[Feature Request]: update metadata of documents via pythin API
Is there an existing issue for the same feature request?
- [x] I have checked the existing issues.
Is your feature request related to a problem?
It is quite a good feature to set metadata of a document in the Web UI. But since I usually have over thousands documents in a database, it is hard and boring to insert the metadata mannually.

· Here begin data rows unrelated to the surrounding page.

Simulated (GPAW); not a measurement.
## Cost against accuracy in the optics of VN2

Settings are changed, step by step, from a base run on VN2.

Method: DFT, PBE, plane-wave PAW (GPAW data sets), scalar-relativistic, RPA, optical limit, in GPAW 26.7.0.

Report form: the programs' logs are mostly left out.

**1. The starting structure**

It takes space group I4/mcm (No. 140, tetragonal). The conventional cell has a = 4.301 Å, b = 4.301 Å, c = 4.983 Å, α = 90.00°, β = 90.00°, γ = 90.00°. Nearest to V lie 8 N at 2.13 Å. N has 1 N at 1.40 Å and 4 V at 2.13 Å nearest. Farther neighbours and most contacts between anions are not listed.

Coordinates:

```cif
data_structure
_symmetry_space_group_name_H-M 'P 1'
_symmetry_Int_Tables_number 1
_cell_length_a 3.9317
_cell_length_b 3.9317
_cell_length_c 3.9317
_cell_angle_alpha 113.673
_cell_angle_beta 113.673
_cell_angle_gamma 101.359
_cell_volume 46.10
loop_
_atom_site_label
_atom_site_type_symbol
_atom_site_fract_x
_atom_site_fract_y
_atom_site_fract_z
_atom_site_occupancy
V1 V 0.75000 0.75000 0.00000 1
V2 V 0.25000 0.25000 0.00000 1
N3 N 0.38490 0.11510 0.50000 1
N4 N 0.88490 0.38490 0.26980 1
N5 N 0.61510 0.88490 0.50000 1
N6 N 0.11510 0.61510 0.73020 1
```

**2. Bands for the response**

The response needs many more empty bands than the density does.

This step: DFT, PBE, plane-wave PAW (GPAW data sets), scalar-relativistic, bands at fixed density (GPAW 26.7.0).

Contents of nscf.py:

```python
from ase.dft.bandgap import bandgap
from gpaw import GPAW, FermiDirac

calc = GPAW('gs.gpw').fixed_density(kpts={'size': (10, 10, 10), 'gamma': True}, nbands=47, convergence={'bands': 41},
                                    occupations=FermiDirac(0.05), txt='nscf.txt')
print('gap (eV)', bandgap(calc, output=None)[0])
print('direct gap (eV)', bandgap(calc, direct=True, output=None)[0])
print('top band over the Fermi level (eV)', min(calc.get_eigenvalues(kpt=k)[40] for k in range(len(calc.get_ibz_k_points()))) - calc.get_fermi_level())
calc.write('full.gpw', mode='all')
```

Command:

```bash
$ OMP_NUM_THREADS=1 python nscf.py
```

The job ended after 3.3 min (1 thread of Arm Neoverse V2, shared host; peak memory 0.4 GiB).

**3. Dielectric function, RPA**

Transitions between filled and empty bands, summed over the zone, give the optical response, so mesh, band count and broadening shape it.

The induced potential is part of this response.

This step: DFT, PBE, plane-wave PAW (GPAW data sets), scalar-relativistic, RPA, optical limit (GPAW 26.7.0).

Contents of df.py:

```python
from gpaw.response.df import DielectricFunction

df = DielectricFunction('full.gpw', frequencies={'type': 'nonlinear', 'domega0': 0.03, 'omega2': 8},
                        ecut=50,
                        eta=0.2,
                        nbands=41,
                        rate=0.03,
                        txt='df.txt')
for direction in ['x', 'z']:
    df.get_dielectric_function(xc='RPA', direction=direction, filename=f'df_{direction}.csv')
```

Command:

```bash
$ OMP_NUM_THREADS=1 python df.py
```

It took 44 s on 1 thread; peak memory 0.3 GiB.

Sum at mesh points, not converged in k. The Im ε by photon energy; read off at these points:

Describe the feature you'd like
I would like to add or update metadata of certain document by python API, so that we could manange metadata of documents efficiently.
Thanks!
Describe implementation you've considered
Something like below:
from ragflow_sdk import RAGFlow
doc_meta = {"author": "John", "pub_date": "2025-01-03", "type": "fiction"}
rag_object = RAGFlow(api_key="<YOUR_API_KEY>", base_url="http://<YOUR_BASE_URL>:9380") dataset = rag_object.list_datasets(id='id') dataset = dataset[0] doc = dataset.list_documents(id="wdfxb5t547d") doc = doc[0] doc.update([{"chunk_method": "manual"}, "metadata": doc_meta])
Documentation, adoption, use case
Additional information
No response
Edited : Review the comments below, as they more accurately describe the problem and the proposed solution. i've run a python script with update function to change "meta_fields" and i've asked the ai chat to provide the metadata for chunks retrieved and it only worked with manually setted metadata( the changes ). By the way , list_documents doesn't return "meta_fields" The update function does not work as intended for metadata or meta_fields. @KevinHuSh
It's already full filled. FYI
It's already full filled. FYI
When the name is not modified, the meta_fields cannot be changed.
if "name" in req and req["name"] != doc.name:
if (
pathlib.Path(req["name"].lower()).suffix
!= pathlib.Path(doc.name.lower()).suffix
):
return get_result(
message="The extension of file can't be changed",
code=settings.RetCode.ARGUMENT_ERROR,
)
for d in DocumentService.query(name=req["name"], kb_id=doc.kb_id):
if d.name == req["name"]:
return get_error_data_result(
message="Duplicated document name in the same dataset."
)
if not DocumentService.update_by_id(document_id, {"name": req["name"]}):
return get_error_data_result(message="Database error (Document rename)!")
if "meta_fields" in req:
if not isinstance(req["meta_fields"], dict):
return get_error_data_result(message="meta_fields must be a dictionary")
DocumentService.update_meta_fields(document_id, req["meta_fields"])
informs = File2DocumentService.get_by_document_id(document_id)
if informs:
e, file = FileService.get_by_id(informs[0].file_id)
FileService.update_by_id(file.id, {"name": req["name"]})
I've come across the same issue with the endpoint: PUT /api/v1/datasets/{dataset_id}/documents/{document_id}. Without changing the name of the documents, the meta_fields won't be updated even after getting a 200 response.
Thank you so much! I will give a try.